The use of protocols has become standard practice over the past couple of decades  to  enable financial firms to quickly change large volumes of contractual documents in order to meet regulatory timelines and respond swiftly to market events, with over 50 protocols created to  deal  with  the changes to regulations and legislation over the past 17 years. Clearly this is a powerful model but the level of complexity has increased significantly since the introduction of the European Monetary Union (EMU) protocol. As the industry waits for the extension of  the extremely  complex  Resolution  Stay (Living Wills) protocol and anticipated introduction of a BCBS-­‐IOSCO related protocol, Akber Datoo, founder and managing partner of D2 Legal Technology, calls on financial institutions and regulators -­‐ who now also appear to consider protocols to be a panacea for all -­‐ to consider the underlying risk before it is too late.

Protocol  Complexity

Since International Swaps and Derivatives Association’s (ISDA) creation of the European Monetary Union (EMU) protocol when  the  single  European  currency  was  first  introduced,  this  methodology has become the go-­‐to mechanism to enable financial institutions and their counterparties to amend affected contracts without the need to trawl through and renegotiate every single document.
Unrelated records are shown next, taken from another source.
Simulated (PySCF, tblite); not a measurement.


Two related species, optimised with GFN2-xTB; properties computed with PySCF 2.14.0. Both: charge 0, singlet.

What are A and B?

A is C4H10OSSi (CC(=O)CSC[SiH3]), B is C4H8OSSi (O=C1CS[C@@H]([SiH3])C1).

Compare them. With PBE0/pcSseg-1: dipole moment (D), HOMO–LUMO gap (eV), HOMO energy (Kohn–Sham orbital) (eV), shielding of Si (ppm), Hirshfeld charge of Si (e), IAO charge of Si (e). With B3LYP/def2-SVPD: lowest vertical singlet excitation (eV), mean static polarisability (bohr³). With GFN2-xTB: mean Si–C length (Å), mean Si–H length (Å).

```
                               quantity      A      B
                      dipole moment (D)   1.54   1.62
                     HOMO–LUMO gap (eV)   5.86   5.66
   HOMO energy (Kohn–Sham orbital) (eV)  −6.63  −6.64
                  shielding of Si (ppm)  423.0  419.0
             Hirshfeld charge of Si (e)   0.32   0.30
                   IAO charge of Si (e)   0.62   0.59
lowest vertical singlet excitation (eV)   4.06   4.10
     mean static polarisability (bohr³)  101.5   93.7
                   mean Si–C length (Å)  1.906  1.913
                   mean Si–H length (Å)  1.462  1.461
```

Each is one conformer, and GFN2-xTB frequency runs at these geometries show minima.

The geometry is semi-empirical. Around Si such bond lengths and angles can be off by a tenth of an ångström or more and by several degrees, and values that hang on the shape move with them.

However, during the past 17 years these protocols have become significantly more complex. Whilst admittedly in response to increasingly intricate and un-­‐coordinated regulation from different regulators, this complexity has created a  strong  risk  that  organisations  no  longer  know  or understand the ultimate impact of the protocol and the contract terms in place with a counterparty. The BCBS-­‐IOSCO protocol, for example, puts in place new documentation  annexes  with  a counterparty and affects some very significant commercial terms in areas of increasing regulatory scrutiny, such as the use and segregation of client assets/money, raising the chance of unintended business consequences, large operational losses or regulatory fines.

In effect, this reliance – or over-­‐reliance – on protocols may assist the contract negotiation task required by regulatory or other market events but, in the process, is simply deferring the task of understanding the changes needed to the documentation with their counterparty and creating  a massive legal data problem.

Ticking Time Bomb

Despite the growing reliance on protocols,  in a survey of  17 banks undertaken in 2013, just one institution had robust processes in place to adequately handle protocol adherence from a legal data perspective – and there is little sign that the situation has improved since then. How does an organisation know if a counterparty has adhered to a specific protocol?   Right now, the only option is to routinely check the ISDA website – something that few financial institutions appear to undertake. The reality is that there is no audit trail, no process for checking and storing counterparty adherence elections – or instances where adherence is revoked.

Critically, few organisations are even considering the downstream implication of specific protocol adherence.   Despite the belated introduction of systems and processes around legal contract data, most banks are still failing to take into account the implications of these protocols and hence have no understanding of the impact of adherence on a contract for the people and systems that use this information on a daily basis. As a result, this critical legal data can be left in a highly uncertain state. One only needs to consider the irony of the ISDA 2014 Collateral Agreement Negative Interest Protocol, which only automatically amends the terms of an agreement if it doesn’t contain a “Protocol Excluded Modifying Provision”. But of course few firms can automatically determine whether that is the case without manually reviewing their agreements (which they have for the most part, failed to do).

There is a time and a place for protocols. However, the reality is that over-­‐reliance on protocols has created a weapon of mass data destruction. As the Resolution Stay protocol is broadened to the wider market and the BCBS-­‐IOSCO protocol is introduced there is a very real risk that unless banks and regulators alike reconsider the true implications of this model the industry will, once again, find itself in the spotlight for a major financial failure.